IMP logo
IMP Manual  develop.63b38c487d,2024/12/21
RMF

The IMP.rmf module acts as a link between RMF files and IMP data structures. Currently, three types of data are linked:

For each type of data, there is a set of functions declared in foo_io.h and defined in foo_io.cpp. These functions support four major operations

  • addition of new data to the RMF file: this creates a hierarchy of nodes in the RMF and stores a link between those nodes and the corresponding IMP::Objects
  • creation of IMP structures from the RMF: IMP data structures are created based on corresponding data contained in the RMF file
  • link existing IMP structures to the RMF: existing IMP data structures are linked to data stored in the RMF. The two must correspond exactly (eg the RMF must have been created by adding those IMP data structures to the file).
  • saving a frame to a file: a new frame is added to the RMF file and all linked data is used to write data to that frame.

The links between IMP data structures are done via IMP::rmf::LoadLink and IMP::rmf::SaveLink. These are data structures associated with the RMF file (the RMF library provides a mechanism for this) that store persistent state that is available as long as the file is open. There is one load and one save link class per type of data.

Hierarchy

atom::Hierarchy data is stored as RMF::REPRESENTATION nodes in the file.

There is exactly one node in the RMF file per IMP::Particle in the hierarchy. The link classes are implemented in terms of a bunch of helper classes, each of which handles a particular type of data.

The main tricky part is handling rigid bodies. In particular, the particles defining the rigid body are not always part of the IMP hierarchy, and older RMF files (where rigid bodies were written differently) must also be handled.

Rigid bodies that are not part of the IMP::atom::Hierarchy are handled by

  • at each node in the hierarchy, checking if all core::XYZ particles in the subtree are part of the same rigid body
  • if so, pretend that the current particle is the actual rigid body.
  • since this can result in one IMP rigid body having many corresponding nodes in the RMF, a tag (an id integer) is added to such rigid bodies so they can be combined when creating from the file

When writing coordinates of things that are rigid bodies, the internal coordinates are written to the RMF rather than the global coordinates. This makes the files more compact. It works since the rigid bodies are written as RMF::decorator::ReferenceFrame nodes in the file, which effectively provides a transformation to the coordinates of things underneath it.

Restraints

Restraints are stored as RMF::FEATURE nodes in the file.

Restraints are more or less write only, in contrast to the other types. There are create functions, but since the RMF doesn't contain enough data to actually create the correct IMP type, these just create dummy restraints whose score is simply the value stored in the file (and which don't have any derivatives). As a result, it is not clear that they can be used for much beyond verifying scores and some simple analysis.

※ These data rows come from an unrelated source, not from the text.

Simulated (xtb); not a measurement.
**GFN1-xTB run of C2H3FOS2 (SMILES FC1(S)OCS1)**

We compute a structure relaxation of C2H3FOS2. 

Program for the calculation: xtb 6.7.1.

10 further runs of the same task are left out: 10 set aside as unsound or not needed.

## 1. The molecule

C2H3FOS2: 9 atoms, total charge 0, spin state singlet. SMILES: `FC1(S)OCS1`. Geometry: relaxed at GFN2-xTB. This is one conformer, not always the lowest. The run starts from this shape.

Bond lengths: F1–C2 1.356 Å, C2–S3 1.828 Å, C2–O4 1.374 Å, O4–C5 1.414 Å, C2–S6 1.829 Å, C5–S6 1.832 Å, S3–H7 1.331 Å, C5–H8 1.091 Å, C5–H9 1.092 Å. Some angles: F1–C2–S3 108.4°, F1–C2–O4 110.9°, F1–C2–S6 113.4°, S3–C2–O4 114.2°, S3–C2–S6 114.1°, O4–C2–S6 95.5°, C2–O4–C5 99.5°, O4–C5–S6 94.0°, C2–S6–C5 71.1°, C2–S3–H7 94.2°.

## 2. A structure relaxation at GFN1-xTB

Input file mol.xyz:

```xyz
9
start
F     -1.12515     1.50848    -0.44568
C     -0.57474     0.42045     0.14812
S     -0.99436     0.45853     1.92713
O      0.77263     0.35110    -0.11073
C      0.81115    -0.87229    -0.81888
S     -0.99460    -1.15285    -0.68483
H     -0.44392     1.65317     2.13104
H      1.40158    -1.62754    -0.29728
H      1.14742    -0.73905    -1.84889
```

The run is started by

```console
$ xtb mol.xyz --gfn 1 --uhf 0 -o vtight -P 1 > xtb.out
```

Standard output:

Each IMP::Restraint added to the RMF is written as follows:

  • a RMF node is created for the restraint itself, containing one score per frame
  • IMP::Restraint::create_current_decomposition() is called on the restraint. If this decomposition contains more than one restraint, then child nodes are added for each restraint and they are stored recursively.
  • all leaves have the (static) list of RMF nodes that they involve written.

Mapping between the sub-restraints created by create_current_decomposition() and RMF nodes is slightly non-trivial. It is done based on the set up input particles for each restraint returned by create_current_decomposition(). For each such restraint, the link first checks in a map if there is already a node with that set of inputs, if so, it reuses that. If not, it creates a new one.

Geometry

Geometry is stored as RMF::SHAPE nodes in the file.

The functionality provided in IMP::display::Geometry doesn't map entirely naturally on to RMF's geometry support. On the IMP side, things are implemented in terms of an ephemeral decomposition of complex geometric objects into simple ones (eg, a bounding box can be decomposed into edges, but each time you ask for the decomposition, you will get a different set of IMP::Objects). The RMF side expects a hierarchy whose structure stays constant across frames. As a result, each type of geometry object has to be special cased in IMP.rmf. Currently there is support for

  • segments
  • balls
  • bounding boxes
  • cylinders
  • points

Considerations

For each piece of data stored in the RMF, a decision has to be made whether to store it once per file (using the RMF set_static_foo() methods), once per frame (using the RMF set_frame_foo() methods), or automatically (using RMF set_foo() methods). In IMP.rmf, in general things are stored once per file with the exception of coordinates/transformations of things that are not rigid parts of rigid bodies, which are stored once per frame. This could be changed to using automatic for almost everything, but that is

  • a bit slower as it has to check each time if the value is different than what is already stored
  • not something that other programs expect for things like residue index

In particular, it might make sense for radii to become automatic.

One must be very careful not to store any RMF::NodeHandle or RMF::FileHandle objects in the adaptors as these will keep the RMF file open indefinitely (since the handles will keep the file alive and the file keeps the adaptor alive and the adaptor keeps the handle alive).